RE: Unicode character transformation through XSLT

From: Jain, Pankaj (MED, TCS) (Pankaj.Jain@med.ge.com)
Date: Wed Mar 12 2003 - 12:23:48 EST

  • Next message: Dominikus Scherkl: "RE: sorting order between win98/xp"

    Hi ftang/james..

    thanks for the details explanation. and now I the root problem of my
    error.

    I have following string is in database as Long in which the special
    character(?) is equivalent to ndash(-)

    E8C ? 6 to 10

    And i am using following code to write the string from database to
    property file, and in property file i am getting following string.

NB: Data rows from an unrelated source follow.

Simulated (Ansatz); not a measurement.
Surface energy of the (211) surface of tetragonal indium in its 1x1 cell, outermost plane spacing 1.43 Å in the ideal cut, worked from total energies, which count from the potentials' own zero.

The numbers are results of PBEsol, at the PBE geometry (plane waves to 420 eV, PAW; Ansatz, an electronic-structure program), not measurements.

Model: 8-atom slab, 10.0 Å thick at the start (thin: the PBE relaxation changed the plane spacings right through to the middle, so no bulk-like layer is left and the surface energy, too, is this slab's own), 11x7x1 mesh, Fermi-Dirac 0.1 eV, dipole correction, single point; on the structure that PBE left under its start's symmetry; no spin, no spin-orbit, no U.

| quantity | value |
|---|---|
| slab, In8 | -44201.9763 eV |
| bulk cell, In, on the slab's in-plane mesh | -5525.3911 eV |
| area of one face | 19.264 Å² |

    value= E8C \uFFE2\uFF80\uFF93 6 to 10

    And as \uFFE2\uFF80\uFF93 is not equivalent to ndash, I am not able to
    figure out why it is coming in property file.

    Do we need to specify in my java program any type of encoding like
    utf-8.

    pls let me know where is the problem.

    Here is my code..

    while(rsResult.next())

    {

    /*Get the file contents from the value column*/

    ipStream = rsResult.getBinaryStream("VALUE");

    strBuf = new StringBuffer();

    while((chunk = ipStream.read())!=-1)

    {

    byte byChunk = new Integer(chunk).byteValue();

    strBuf.append((char) byChunk);

    }

    prop.setProperty(rsResult.getString("KEY"), strBuf.toString());

    }

    /*Write to o/p stream*/

    //opFile = new FileOutputStream(strFileName+".properties");

    opFile = new FileOutputStream(strFileName);

    /*Store the Properties files*/

    prop.store(opFile, "Resource Bundle created from Database View
    "+vctView.get(i));

     

     

     

    Thnaks

    -Pankaj

     

     

     

     

    -----Original Message-----
    From: ftang@netscape.com [mailto:ftang@netscape.com]
    Sent: Tuesday, March 11, 2003 6:09 PM
    To: Jain, Pankaj (MED, TCS)
    Cc: 'jameskass@att.net'; 'unicode@unicode.org'
    Subject: Re: Unicode character transformation through XSLT

    Because the following code got apply to your unicode data

    1. convert \u to unicode -
    \uFFE2\uFF80\uFF93
     become
    three unicode characters-
    U+FFE2, U+FF80, U+FF93
    This is ok
    2. a "Throw away hihg 8 bits got apply to your code" so
    it became 3 bytes
    E2 80 93

    3. and some code treat it as UTF-8 and try to convert it to UCS2 again,
    so

    E2 = 1110 0010 and the right most 4 bits 0010 will be used for UCS2
    80 = 1000 0000 and the right most 6 bits 00 0000 will be used for UCS2
    93 = 1001 0011 and the right most 6 bits 01 0011 will be used for UCS2

    [0010] [00 0000] [01 0011] = 0010 0000 0001 0011 = 2013
    U+2013 is EN DASH

    so... in your code there are something very very bad which will corrupt
    your data.
    Step 2 and 3 are very bad. You probably need to find out where they are
    and remove that code.

    read my paper on
    http://people.netscape.com/ftang/paper/textintegrity.html
    <http://people.netscape.com/ftang/paper/textintegrity.html>
    Probably your Java code have one or two bugs which listed in my paper.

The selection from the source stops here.